Educational technology can be useful for taking that step towards setting boundaries and establishing balance. Let’s discuss how we can use technology to improve our overall wellness without forgoing our passion for the profession and commitments to our students and broader communities.
Set Work Hours
As devoted as you may be, teaching doesn’t require you to be available 24/7. While it can be difficult to find time to follow up on situations during the day, that doesn’t mean that you have to spend your evening responding to students’ and parents’ messages on ‘Class Dojo’.
While there are lots of benefits to applications that facilitate parent-teacher and teacher-student communication, one downside is that they can make you feel obligated to be available around the clock. One recommendation is to adjust the notification setting or setting downtime for these types of work applications. It can be tempting to send parents a short message in the evening to tell them about a school activity or how their child did during the day, but these messages often tend to take more time than initially planned and open the door for parents and students to reply to you during off hours.

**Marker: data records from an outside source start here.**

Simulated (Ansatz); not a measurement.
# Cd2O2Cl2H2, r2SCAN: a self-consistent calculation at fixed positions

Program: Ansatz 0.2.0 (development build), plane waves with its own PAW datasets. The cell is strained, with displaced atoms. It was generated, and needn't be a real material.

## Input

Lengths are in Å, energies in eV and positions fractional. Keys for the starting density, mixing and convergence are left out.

Don’t want parents or students to think that you’re being rude or ignoring them if you don’t immediately respond to their messages? Tell them about your screen time limits and why they are important to you. This information will not only help them to respect your boundaries, but it will also give them an indicator of what to expect with regard to response time. Plus, you’ll be nurturing digital competency by modeling and explicitly teaching about screen time and media balance.
Do more with less
Despite the temptation of novelty, you don’t need a new activity or center for every lesson. It is easy to lose a whole prep period scrolling through endless online resources. You can save time by not reinventing the wheel every day.
Reusing an activity is less time-consuming and encourages students to dive deeper into content, ask more questions, and solidify concepts. When you find a good website, resource, or worksheet, bookmark it (or add it to a Wakelet, Padlet, or Pinterest Board) and revisit the resources throughout the year. Having these resources on ‘Tab’, and organized online will help reduce your prep time!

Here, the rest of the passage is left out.